Mission San Xavier del Bac was named to the 2016 World Monuments Watch — a list of cultural heritage sites that are fragile and in need of international attention in hopes of ensuring their future.

“We hope that the international recognition will result in more opportunities to develop a funding stream,” said Miles Green, executive director of the nonprofit Patronato San Xavier, which promotes the restoration, maintenance and preservation of the mission on the Tohono O’odham reservation, just southwest of Tucson.

This is the first time the mission has made the list. It will stay on the list for two years. The World Monuments Fund’s 2016 World Monuments Watch list includes the Brussels Palace of Justice; colonial churches of Santiago, Cuba; the demolition of historic buildings in Bucharest, Romania; and World War II concentration camps in Italy.

“We are thrilled to be in the global spotlight,” Green said. “The mission is a world treasure, and we are in extraordinary international company as a member of the 2016 Watch.”

“This could not come at a better time, as we’re in the middle of a capital campaign to raise the needed dollars to restore the east tower of the mission and to build an endowment that will help with the mission’s upkeep in the years to come,” said Chuck Albanese, president of the Patronato San Xavier board of directors, in a news release.

The Patronato San Xavier’s current capital campaign goal is $3 million to complete the east tower. It has raised about $800,000, Green said. He said about $20 million worth of work remains, including the mission’s facade, mortuary chapel and the east wing. Since 1978, Patronato San Xavier has raised $11 million — mostly from Southern Arizona donors and through grants — for restoration work including the west tower, the interior, the roof and the main chapel, Green said.

Green said the Patronato San Xavier, founded by Southern Arizona community leaders in 1978, is “exploring the opportunity of how we might bring in groups to work on the mission that can offer training opportunities for young people in our community. They can learn significant skills that might serve a dual purpose as a talent base to employ and preserve the mission.”

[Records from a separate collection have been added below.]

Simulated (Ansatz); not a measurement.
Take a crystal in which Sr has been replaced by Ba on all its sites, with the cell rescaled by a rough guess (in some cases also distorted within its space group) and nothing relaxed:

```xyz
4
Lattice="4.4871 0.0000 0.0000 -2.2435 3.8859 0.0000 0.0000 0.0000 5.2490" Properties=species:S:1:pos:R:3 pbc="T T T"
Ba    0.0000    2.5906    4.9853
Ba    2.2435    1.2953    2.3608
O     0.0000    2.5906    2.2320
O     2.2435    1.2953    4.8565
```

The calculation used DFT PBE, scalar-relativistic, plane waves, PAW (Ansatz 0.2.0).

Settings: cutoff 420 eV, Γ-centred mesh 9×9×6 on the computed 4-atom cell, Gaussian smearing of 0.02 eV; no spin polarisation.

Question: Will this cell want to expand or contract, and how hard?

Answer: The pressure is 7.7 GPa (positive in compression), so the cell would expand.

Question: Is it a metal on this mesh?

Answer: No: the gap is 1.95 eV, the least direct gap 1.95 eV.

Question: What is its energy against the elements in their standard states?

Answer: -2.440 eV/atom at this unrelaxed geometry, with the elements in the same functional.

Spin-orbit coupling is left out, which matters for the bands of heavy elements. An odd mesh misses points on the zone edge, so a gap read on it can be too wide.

Green pointed to Tim Lewis — a member of the Tohono O’odham community of Wa:k — who worked under Guggenheim conservator Paul Schwartzbaum to preserve and clean the interior. Beginning in 1992, the team spent six years conserving the wall paintings and sculpture inside the church. Since 2002, Lewis and his wife, Matilde Rubio, have continued preserving the interior.

“They are the primary conservators who work daily to stabilize the interior paint on the chapels and surfaces within the church,” Green said.